The Mill and the Cross / Młyn i Krzyż (Poland/Sweden, 2010)

directed by Lech Majewski, drama, 95 min, fr subtitles
written by Lech Majewski, Michael Gibson
with Rutger Hauer, Charlotte Rampling, Michael York

The film, based on the book of the same title by Michael Francis Gibson is a rather unique attempt to transfer to film the world of a painter and a painting. By combining historical reconstruction and digital image processing, Majewski succeeds remarkably well and the viewer literally enters into Bruegel's masterpiece "Way to Calvary".

The director focuses at first on the creative process, the emergence of the work and contradictions related to the status of the artist, but at the same time traces the lives of a dozen characters through whom the viewer is immersed in Flanders of the second half of the 16th century. It is a dark time - the Spaniards have introduced a reign of terror, pursuing "heretical" protestants, crucifying and burying them alive.
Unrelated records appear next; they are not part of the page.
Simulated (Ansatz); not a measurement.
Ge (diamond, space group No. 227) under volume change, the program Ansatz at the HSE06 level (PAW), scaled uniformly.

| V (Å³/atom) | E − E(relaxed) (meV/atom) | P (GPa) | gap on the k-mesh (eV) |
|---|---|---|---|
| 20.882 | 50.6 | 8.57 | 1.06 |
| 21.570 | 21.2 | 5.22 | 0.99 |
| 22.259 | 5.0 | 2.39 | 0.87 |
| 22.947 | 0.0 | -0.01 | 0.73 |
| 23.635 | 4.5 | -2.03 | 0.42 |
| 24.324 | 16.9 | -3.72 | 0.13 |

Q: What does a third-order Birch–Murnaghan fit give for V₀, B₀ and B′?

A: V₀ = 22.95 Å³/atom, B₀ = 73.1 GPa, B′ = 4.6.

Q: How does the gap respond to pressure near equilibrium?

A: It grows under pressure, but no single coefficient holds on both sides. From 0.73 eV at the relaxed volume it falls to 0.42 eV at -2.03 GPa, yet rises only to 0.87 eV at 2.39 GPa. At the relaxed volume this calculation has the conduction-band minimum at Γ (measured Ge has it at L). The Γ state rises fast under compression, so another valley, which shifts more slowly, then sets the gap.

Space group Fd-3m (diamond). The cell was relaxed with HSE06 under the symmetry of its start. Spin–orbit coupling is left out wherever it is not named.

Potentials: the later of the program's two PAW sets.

Thus emerges a striking allegory from the parallel between the suffering of Christ depicted in the painting and the suffering of Flanders oppressed by the Spanish. Bruegel appears as a painter of great depth and modernity and the duo Gibson-Majewski as his remarkable spokesmen.

Awards:
Gdynia Film Festival 2011 (Special Jury Award, Best Scenography)
Premieres at Sundance, Rotterdam, special screening at Le Louvre

+ attended by the director and actor Dorota Lis

Followed by

Lech Majewski. The world according to Bruegel (Poland, 2010)
directed by Dagmara Drzazga, documentary, 43 mn, eng subtitles

This documentary starts as a "making of" of the film The Mill and the Cross, but develops into an in-depth reflection on what Bruegel and Majewski have to tell us about art, religion and philosophy and why this is relevant to us almost 500 years after the "Way to Calvary" was completed.